1. This is a clear case of cover art-music mismatch, since Symphonie Nr. 1 is about nature and features a male protagonist (hence why it was titled “Titan”) … not sure how the two relate with one another, and not sure that Mahler knew either, but it has nothing to do with a mother and her daughter enjoying the city life. Nice painting, though.
2. This is one of Gustav Mahler’s shortest symphonies; this particular performance clocks in at exactly 50 minutes.
This would be true even if Symphony Nr. 1 were performed with the “Blumine” movement – a slow, lyrical piece that’s sometimes performed separately that originally slotted between the first and second movements before it was eventually cut out because of negative critical reception (critic Ernst Otto Nodnagel called it “trivial”).
3. The second movement (“Under Full Sail”), the shortest, is the most expendable (again: what does this have to do with the concept? The protagonist is supposed to die sometime during this dance scene as his funeral takes place immediately after). Love the section from 1:41 onwards, where the strings start a quick descent before the main theme returns. But half of the movement is devoted to a slow waltz that’s nothing special.
4. The first movement (“Spring and No End”) is the symphony’s second-most evocative section, which is supposed to sound like the “awakening of nature from a long winter’s sleep” and indeed it does, with the strings playing a high-pitched drone and the trumpet fanfare announcing the new season coming from off-stage, and the later, the incorporation of the cuckoo interval (you’ll hear these things again in the fourth movement).
The ending of the first movement and certain parts of the fourth movement (“From the Inferno to Paradise”) are the symphony at its most exciting. The fourth movement comes practically out of nowhere after the quiet conclusion of the preceding movement, opening with a cymbal crash and a dissonant chord. After that, the string melody from 2:32 – 2:40 might be Mahler’s best here, beginning the transition into the fourth movement’s songlike section (3:17-onwards). But for the most part, the fourth movement is really bombastic: climax after climax to signify the hero’s escape from hell.
That being said, the ending is good. Notice the shrill alarm that first starts at the 15:31 mark. Particularly love when the strings start sawing away at the 16:32 mark, letting the horns take care of the melody before returning to that alarm sound as the drums come in.
4. The best (and most evocative) of the four movements is easily the third (“Death March in Callot’s Manner”, inspired by “The Hunter’s Funeral” where animals lead a funeral for a hunter), which is funny because it’s the one that caused the most umbrage amongst listeners when Mahler first debuted Symphonie Nr. 1 (which caused Mahler to shelf it for three years after). Quoting critic August Beer, from the Pester Lloyd:
“The reception of the Symphony was as divergent as the two halves of the work. Our concert audience … listened with alert interest to the first section, and Mahler, who also conducted, received warm applause after every movement. After the Death March the mood changed, and after the Finale there was slight and nevertheless audible opposition.”

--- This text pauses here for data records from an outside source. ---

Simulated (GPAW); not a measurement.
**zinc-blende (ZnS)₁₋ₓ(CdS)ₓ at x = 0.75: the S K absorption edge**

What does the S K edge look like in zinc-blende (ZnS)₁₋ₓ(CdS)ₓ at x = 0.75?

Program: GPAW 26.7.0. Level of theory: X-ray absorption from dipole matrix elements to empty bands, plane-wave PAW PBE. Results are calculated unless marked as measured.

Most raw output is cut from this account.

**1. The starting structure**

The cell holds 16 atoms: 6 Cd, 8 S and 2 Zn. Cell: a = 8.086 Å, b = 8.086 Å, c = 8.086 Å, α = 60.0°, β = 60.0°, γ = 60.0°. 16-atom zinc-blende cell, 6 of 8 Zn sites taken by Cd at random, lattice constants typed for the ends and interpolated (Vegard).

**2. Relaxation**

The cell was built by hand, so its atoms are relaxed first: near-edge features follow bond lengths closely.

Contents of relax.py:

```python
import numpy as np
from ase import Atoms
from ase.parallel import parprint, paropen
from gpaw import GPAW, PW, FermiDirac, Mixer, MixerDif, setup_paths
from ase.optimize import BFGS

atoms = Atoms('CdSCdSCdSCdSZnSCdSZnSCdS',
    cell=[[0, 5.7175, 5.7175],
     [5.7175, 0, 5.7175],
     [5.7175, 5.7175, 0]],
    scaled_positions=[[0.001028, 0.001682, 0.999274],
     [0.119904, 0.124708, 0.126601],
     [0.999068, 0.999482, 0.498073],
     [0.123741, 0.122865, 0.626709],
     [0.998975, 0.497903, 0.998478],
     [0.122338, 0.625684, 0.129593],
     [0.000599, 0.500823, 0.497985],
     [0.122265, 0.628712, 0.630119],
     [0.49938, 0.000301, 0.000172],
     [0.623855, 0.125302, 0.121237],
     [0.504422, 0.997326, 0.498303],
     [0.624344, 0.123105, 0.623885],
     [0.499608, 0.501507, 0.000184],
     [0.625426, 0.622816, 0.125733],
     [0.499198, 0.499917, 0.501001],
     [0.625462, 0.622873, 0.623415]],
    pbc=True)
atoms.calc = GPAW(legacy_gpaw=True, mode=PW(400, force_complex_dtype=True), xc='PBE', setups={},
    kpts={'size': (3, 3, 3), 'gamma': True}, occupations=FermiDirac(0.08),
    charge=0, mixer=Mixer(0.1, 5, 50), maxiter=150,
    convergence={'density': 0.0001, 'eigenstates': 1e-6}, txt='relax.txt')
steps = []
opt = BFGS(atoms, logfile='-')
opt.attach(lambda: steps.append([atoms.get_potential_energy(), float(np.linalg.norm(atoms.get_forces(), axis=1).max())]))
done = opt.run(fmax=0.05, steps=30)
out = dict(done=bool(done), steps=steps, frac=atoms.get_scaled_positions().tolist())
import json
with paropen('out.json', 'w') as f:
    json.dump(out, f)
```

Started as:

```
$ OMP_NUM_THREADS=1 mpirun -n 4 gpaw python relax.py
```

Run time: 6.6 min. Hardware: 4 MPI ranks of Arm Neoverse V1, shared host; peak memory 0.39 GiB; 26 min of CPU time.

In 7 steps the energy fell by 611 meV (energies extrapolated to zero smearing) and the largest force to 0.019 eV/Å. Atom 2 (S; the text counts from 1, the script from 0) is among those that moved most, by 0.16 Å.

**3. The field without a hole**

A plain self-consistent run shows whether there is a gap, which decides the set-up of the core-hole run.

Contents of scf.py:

“Death March in Callot’s Manner” starts with a timpani beating out a slow march while a solo contrabass plays “Frere Jacques” (also known as “Brother Martin, Are You Sleeping”), transposed on a minor key such that a song that’s traditionally sung by schoolchildren becomes a funeral procession.
From here, Mahler starts introducing the other instruments to first round out the melody and then to start playing counterpoint melodies that eventually completely change the atmosphere from a funeral into the exact opposite, starting at the 2:54 mark where the march picks up, and eventually shifting completely at the 5:20 mark where harps introduce the entire symphony’s prettiest section, before eventually turning back into the dirge it started as. The word “grotesque” is perhaps the one that’s most associated with Mahler, and the third movement is the only time that can be described as such.
5. But regardless, Symphonie Nr. 1’s most memorable bits are when it purposefully recalls other tunes (“The Cuckoo,” “Frere Jacques”) or in flashes (the offstage horns of the first movement, the descending melody of the second, the string transition of the fourth), and that’s not a good thing.